Web Usability Audit
According to statistics published by the Online Marketing Institute a web site with poor usability isn't too popular with visitors:
- 85% abandon a site due to poor design
- 83% leave because it takes too many clicks to get what they want
- 62% gave up looking for an item while shopping online
- 40% never return to a site because the content was hard to use
- 50% of sales are lost because visitors can't find content
Unfortunately, most people go on without realizing the effect that the way their site is laid out could be the reason they are unsuccessful; they don't understand how important usability really is.
What is usability and why is it important?
Usability can be simply defined as making something, in this case a web site, easy to use. This means the content is easy to read, visitors can easily navigate the site, pages aren't broken and visitors can accomplish basic tasks. Jakob Nielsen, co-founder of the Nielsen Norman Group, explains why this is so important. "On the Web, usability is a necessary condition for survival. If a website is difficult to use, people leave. If the homepage fails to clearly state what a company offers and what users can do on the site, people leave. If users get lost on a website, they leave. If a website's information is hard to read or doesn't answer users' key questions, they leave. Note a pattern here? There's no such thing as a user reading a website manual or otherwise spending much time trying to figure out an interface. There are plenty of other websites available; leaving is the first line of defense when users encounter a difficulty."
The usability audit
Nielsen suggests that 10 percent of a project's budget be spent on usability. For a new site, this means having an expert weigh in on certain aspects of the design and layout of the site. For an existing web site, this usually means the site will undergo a usability audit to find out where things are broken and how they can be fixed. The usability audit is the process of auditing the web site's interface from the viewpoint of a user to identify any errors in the design as well as their causes. The audit will also provide recommendations for fixing these problems. For web sites, the usability audit usually breaks down into three main categories:
This portion of the audit looks for anything that might prevent a user from accessing any section of the site. Some of the things that an audit might look for are:
- Does the site take too long to load?
- Is the text to background contrast adequate for most people's eyes?

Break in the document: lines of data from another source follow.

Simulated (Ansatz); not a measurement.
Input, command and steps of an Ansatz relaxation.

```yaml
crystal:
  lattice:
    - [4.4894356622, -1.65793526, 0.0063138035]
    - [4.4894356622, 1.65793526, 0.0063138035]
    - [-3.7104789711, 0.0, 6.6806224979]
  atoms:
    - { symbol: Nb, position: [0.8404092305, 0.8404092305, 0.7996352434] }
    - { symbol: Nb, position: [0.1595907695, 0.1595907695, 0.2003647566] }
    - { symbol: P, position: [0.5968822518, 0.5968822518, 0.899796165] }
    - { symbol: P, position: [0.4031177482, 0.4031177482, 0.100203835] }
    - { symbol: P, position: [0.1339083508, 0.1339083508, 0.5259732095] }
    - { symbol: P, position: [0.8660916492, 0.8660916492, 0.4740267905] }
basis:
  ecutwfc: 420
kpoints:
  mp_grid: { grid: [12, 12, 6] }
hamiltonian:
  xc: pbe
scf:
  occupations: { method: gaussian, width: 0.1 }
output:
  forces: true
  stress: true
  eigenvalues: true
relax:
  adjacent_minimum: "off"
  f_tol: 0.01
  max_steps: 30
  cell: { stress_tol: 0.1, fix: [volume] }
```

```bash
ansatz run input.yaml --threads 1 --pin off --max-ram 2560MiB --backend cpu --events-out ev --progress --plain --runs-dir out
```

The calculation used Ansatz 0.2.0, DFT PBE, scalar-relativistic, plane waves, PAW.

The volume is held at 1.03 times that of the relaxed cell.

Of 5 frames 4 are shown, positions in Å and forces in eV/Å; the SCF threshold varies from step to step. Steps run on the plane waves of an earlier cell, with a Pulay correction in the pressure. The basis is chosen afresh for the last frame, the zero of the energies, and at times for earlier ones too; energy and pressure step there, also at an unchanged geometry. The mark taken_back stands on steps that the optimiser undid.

- Is the font easy to read (it's not too small, the spacing is appropriate, it's clear).
- Images load and all images contain appropriate ALT text.
- Flash content is kept to a minimum.
- The site can be viewed on different devices and screen resolutions.
This describes how users are able to move throughout the site and find the information they came looking for. Some aspects that an audit may address are:
- The menu is easily identifiable.
- Navigation labels are clear.
- Logos return the user to the homepage when clicked.
- Links are consistent and work.
- Links are easy to identify.
- Content is searchable.
Content is why people come to a site in the first place so if this part of the site is broken, people will leave. Usability audits will usually address the following content issues:
- Important content is above the fold.
- Headings are clear and descriptive.
- Emphasis and text decoration is used sparingly.
- Images compliment the text.
- Copy is well written at an appropriate level for the audience.
- Page titles and URLs are explanatory.
An outside party should do conducting a usability audit since the designer or site owner is familiar enough with the web site to miss certain flaws that users could find discouraging. Once the results of the audit are back, take the time to plan how you will address each concern. While there will likely be recommendations on what steps to take, it is important to prioritize which elements need to be addressed first and which ones can wait until later. Once the priorities are identified, get to work on fixing problem areas.